The atrocious war, which was persistently waged for so many centuries against the human body and its proper treatment, was most disastrous in its physical, intellectual and moral results. It destroyed the roots of ancient beauty and symmetry, and produced a series of corporeal deformities, distortions, disfigurements, weaknesses and imperfections in both shape and development, which, transmitted from generation to generation, are still conspicuous in the great masses of people. Happily a reaction in favor of the Greek point of view with regard to the relations of body and mind set in, and the "gray-eyed morning" of a new era smiled on the frowning night. Roussean, the great apostle of freedom, hurled the thunders of his fiery eloquence against the strongholds of mental despotism and traditional authority with terrible effect, and on their ruins he laid the corner stone of a new educational empire. Roussean's Emile was the great event of the last century prior to the French revolution. Its boldness of thought and language startled the whole world. While reading it, Kant, the sage of Koenigsberg, was so fascinated that, for the first time, he forgot the walk which he had been in the habit of taking at a certain hour every day of his life. Through his labors gymnastics ceased to be the stock-in-trade of clowns and acrobats and assumed their wonted dignity and importance.

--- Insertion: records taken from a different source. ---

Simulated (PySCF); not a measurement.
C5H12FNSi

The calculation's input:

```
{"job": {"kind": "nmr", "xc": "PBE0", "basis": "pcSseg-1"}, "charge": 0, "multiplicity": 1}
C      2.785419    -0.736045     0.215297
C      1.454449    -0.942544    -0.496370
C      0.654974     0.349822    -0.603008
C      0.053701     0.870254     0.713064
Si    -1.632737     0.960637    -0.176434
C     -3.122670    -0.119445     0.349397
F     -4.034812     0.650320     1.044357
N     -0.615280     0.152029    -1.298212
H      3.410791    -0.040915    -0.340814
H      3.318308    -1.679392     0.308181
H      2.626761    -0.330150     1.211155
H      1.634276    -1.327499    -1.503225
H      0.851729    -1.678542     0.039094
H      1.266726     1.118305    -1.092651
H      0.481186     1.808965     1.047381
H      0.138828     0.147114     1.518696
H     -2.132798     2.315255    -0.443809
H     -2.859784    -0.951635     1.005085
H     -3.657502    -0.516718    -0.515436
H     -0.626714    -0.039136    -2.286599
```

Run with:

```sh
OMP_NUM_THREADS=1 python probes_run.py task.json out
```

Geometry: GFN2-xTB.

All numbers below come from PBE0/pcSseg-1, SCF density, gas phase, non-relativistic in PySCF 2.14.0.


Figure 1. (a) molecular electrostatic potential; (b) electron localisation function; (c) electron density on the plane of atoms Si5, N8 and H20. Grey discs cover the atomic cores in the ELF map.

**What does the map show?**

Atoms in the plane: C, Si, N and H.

These principles very soon developed themselves in Germany, and Professor Jahn of Berlin and his pupils, during the War of Independence, gave them a sudden and important celebrity. To the enthusiasm and skill of these young men, who formed the vanguard of Blucher's army, much of the fervent spirit of national resistance to the domination of the French is undoubtedly to be ascribed. The favor with which gymnastics were then regarded was universal. Kings and people vied with each other in extolling their worth and importance. But in the troublous times that followed the triumpus of the battle-field they fell into disrepute, at least with the governments of Germany. Not only were the promises recalled which had been proclaimed in an hour of need, but the gymnasia throughout the country, with the exception of those of Wurtemburg, were closed in 1819. Jahn and his disciples, the Turners, were denounced as liberals and enemies to the State. The former was thrown into prison and kept there until 1825.

Gymnastics, expatriated from Germany in some degree, were well received in France, and there formed an integral part of education. An attempt made by Prof. Volker, a pupil of Jahn, to transplant them into England was not crowned with equal success. In the meantime all official opposition to them ceased in Germany, and they were finally introduced into the public schools from the lowest to the highest grades in 1842, when Turner's societies, into whose organization the quickening genius of Jahn breathed the life and growth, were flourishing all over the country. Soon after this, physical culture won its way to recognition on both hemispheres as an indispensable part of sound education, and as a preserver of health and restorer of strength, and it has spread very rapidly. During the past twenty-five years due homage has been paid to it in Europe and America, and the magnificent temples and humble tabernacles, which are expressly built in various institutions of learning and in other places for its worship, multiply year by year.

The restoration of gymnastics is one of the most auspicious signs of the times, and the rich results already obtained by their practice are full of meaning and promise for the future. They indicate that the revival of the Greek idea,- that body and mind are two well fitting halves of a perfect whole, and that each of them has its distinct and urgent claims to nurture and development-aided by the exact methods of modern science and guided not by the lamp of observation alone but also by the light of physiological knowledge, will eradicate the seeds and blot out the remaining marks of mediaeval barbarism, and equip the members of the human family for the exigencies of the campaign of life and the demands of civilization.